M-learning is a new education channel that universally assists people in acquiring knowledge and skill via the use of mobile technologies. This study attempts to create a theoretical model, in which student acceptance of Mobile learning implementation in the three Islamic universities in Malaysia are explained and predicted. The model expands the belief concept in Technology Acceptance Model (TAM) and Innovation Diffusion Theory (IDT) by including one more constructs namely, service quality.

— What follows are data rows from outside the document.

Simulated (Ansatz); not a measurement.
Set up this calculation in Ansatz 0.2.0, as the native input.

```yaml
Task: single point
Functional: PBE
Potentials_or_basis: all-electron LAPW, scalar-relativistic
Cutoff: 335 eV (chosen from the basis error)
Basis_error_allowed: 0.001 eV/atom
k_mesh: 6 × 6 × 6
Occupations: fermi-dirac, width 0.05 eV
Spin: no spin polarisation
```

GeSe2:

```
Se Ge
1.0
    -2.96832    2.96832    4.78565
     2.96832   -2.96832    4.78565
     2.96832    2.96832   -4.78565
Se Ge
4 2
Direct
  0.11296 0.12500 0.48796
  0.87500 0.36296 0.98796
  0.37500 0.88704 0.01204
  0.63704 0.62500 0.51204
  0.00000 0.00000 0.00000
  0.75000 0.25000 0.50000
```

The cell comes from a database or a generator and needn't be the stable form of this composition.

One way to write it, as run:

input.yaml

The success or failure of mobile learning services has so far been mainly investigated post trial and thus, it is necessary to investigate the factors, limitations and requirements that impact students’ acceptance of mobile learning prior to implementing the system. This is to ensure that the resources devoted to the implementation will serve their purposes: use and acceptance. Apart from that, as indicated by Embi et al. (2013) and Almatari et al. (2011) the universities could also benefit from the investigation in a sense that the findings of the investigation could aid the universities to strategically plan based on the students’ demands. As such, the universities could make better decision in their technology investment. Williams (2009) stressed the importance of having the knowledge on the influencing factors of m-learning services’ acceptance among students of higher education institutions since m-learning is a crucial alternative platform of learning. Further, individual’s subjective willingness and cognitive engagement in m-learning activities entails one of m-learning’s success factors. In order to enhance the availability of education in Malaysia, Alzaza and Yaakob (2011) have suggested that the higher education should engage in m-learning services. By doing so, Malaysia would be able to meet the priority of its strategy to brand the education particularly, the higher education (Robertson, 2008).
II. THEORETICAL FRAMEWORK
In order to assist in the development of a robust theoretical foundation, two well-established models of adoption and intention which are the Technology Acceptance Model (TAM) and the Innovation Diffusion Theory (IDT) are utilised in this study; both TAM and IDT will be reviewed in the next subsections.
A. Technology Acceptance Model (TAM)
TAM consisted of five components namely, perceived ease of use (PEOU), perceived usefulness (PU), attitude toward using (ATU), behavioural intention to use (BI), and behaviour system use. Specifically, as indicated by Fred D. Davis (1989) PEOU represents the degree to which a user believes that using a particular service would be effortless, while PU means the degree to which an individual perceives that using a particular system would improve the performance of his or her job. PEOU and PU are the two most important factors for system use and in fact, according to Liu and Han (2010) these two elements (PEOU and PU) are the key beliefs which lead to user acceptance of information technology. Meanwhile, ATU directly predicts BI of the users, which determines AU. Later, an extension of TAM or known as TAM2 was proposed by Venkatesh and Davis (2000).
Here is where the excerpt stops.